The appellant was established under the Reserve Bank of Zimbabwe Act [Chapter 22:15] for the purposes of managing the financial affairs of private banking institutions and those of the State in terms of the law. The powers which appellant exercised in the execution of its functions in respect of private banking institutions are set out in s 45 of the Banking Act [Chapter 24:20]. The appellant received into its own account from two commercial banks money held by those banks on behalf of the respondent. This was pursuant to a directive issued to the banks to transfer the money from accounts held with them by the respondent. The directive was purportedly made in terms of s 6(1)(d) of the Reserve Bank of Zimbabwe Act (the paragraph was later repealed), which imposed on the respondent the duty to advance the general economic policies of the Government by doing those things which are permitted by the law. Under s 8(1) of the Act, the respondent could be called upon to meet the settlement by Government of its obligations towards its debtors. In pursuance of this objective, the respondent's Governor issued, through a monetary policy statement announcement, a directive to all commercial banks to transfer all foreign currency held by individuals and institutions with them, into appellant's own account.
The respondent demanded the refund of the money; the appellant did not respond to the demand, and proceedings were instituted by the respondent to recover the money. The appellant opposed the claim, onthree grounds: (a) that it had a right under ss 6(1)(d) and 8(1) of the Act, to issue the directive; (b) that the respondent should have sued the commercial banks, as opposed to itself, for the recovery of the money, there being no privity of contract between the two; and (3) that s 18 of the Act granted it immunity from proceedings of this nature.

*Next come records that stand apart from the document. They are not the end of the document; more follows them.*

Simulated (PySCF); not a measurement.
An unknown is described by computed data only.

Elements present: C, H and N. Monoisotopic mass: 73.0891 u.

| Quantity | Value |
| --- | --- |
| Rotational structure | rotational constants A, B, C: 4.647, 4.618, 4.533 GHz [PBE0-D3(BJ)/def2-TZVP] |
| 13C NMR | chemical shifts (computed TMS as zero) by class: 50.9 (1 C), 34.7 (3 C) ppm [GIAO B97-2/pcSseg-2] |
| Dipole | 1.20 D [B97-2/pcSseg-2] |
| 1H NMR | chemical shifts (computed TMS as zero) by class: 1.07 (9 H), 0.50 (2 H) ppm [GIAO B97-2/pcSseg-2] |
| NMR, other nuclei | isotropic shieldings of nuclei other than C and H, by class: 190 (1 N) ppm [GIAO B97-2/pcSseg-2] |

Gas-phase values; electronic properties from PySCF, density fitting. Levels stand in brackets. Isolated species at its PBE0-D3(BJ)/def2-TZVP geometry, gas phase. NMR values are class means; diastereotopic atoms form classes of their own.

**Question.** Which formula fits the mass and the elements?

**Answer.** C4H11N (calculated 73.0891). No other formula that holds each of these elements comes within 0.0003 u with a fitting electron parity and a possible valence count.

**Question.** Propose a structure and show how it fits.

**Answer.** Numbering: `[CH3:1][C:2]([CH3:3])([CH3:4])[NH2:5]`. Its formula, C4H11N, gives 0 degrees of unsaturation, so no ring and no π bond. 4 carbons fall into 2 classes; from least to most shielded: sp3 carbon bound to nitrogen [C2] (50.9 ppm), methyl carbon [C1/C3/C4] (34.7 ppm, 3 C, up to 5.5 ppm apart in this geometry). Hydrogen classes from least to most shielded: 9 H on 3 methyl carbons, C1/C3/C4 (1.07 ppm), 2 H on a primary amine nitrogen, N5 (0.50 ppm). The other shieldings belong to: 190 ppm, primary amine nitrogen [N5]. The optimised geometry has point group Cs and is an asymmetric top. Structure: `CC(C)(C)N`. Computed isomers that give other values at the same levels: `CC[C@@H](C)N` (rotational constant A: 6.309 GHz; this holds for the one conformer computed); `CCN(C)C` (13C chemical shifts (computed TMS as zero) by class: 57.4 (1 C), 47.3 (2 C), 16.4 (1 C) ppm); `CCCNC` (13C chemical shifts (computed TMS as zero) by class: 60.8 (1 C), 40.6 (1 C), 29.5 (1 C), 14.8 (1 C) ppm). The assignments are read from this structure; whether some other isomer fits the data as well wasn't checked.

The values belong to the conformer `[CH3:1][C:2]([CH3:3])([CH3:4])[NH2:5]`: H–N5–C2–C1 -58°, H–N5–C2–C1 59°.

Held, that the obligation imposed by the Constitution applies to all concerned, including the respondent, the commercial banks, and the appellant. The obligation prohibits, in absolute terms, any transfer of revenue collected by the respondent to any other recipient except the Consolidated Revenue Fund. Any act which has the effect of transferring the money to any other recipient, prior to it getting into the Consolidated Revenue Fund, would be unlawful under the Constitution, regardless of who authorized that transfer. It would not be a valid defence to say that the money was used by government or that the directive came from Government because the Constitution is binding on the Government.
Held, further, that the appellant overshot the scope of its powers under ss 6(1)(d) and 8(1) of the Act. The sections placed on the appellant an obligation, limited to the exercise of the powers of monitoring financial systems. The obligation to advance the economic policies of the Government by making funds available to it is limited to the appellant having monies in its own accounts. The obligation does not authorize the appellant to force transfers of money from other people's accounts.
Held, further, that the immunity the appellant claimed was limited to a situation where the appellant has acted within the confines of the statute. If the appellant were to be sued for a debt, the defence of immunity would only be available to it if the action complained of, or the debt was incurred, in the proper exercise of the powers conferred upon it by the statute. At the time the directive was issued, the immunity provision had not yet come into force.
Held, further, that the unlawful directive issued by the appellant to the commercial banks was the causa sine qua non of the respondent's loss and the appellant was therefore liable to make good the loss. Under s 17 of the Banking Act a commercial bank is under an obligation to comply with any directions given to it by the Reserve Bank in terms of the Act. Whilst the commercial banks were not obliged to obey the directive because it was unlawful, the fact that they acted in accordance with its demands did not absolve the appellant from liability for the consequences of its unlawful conduct.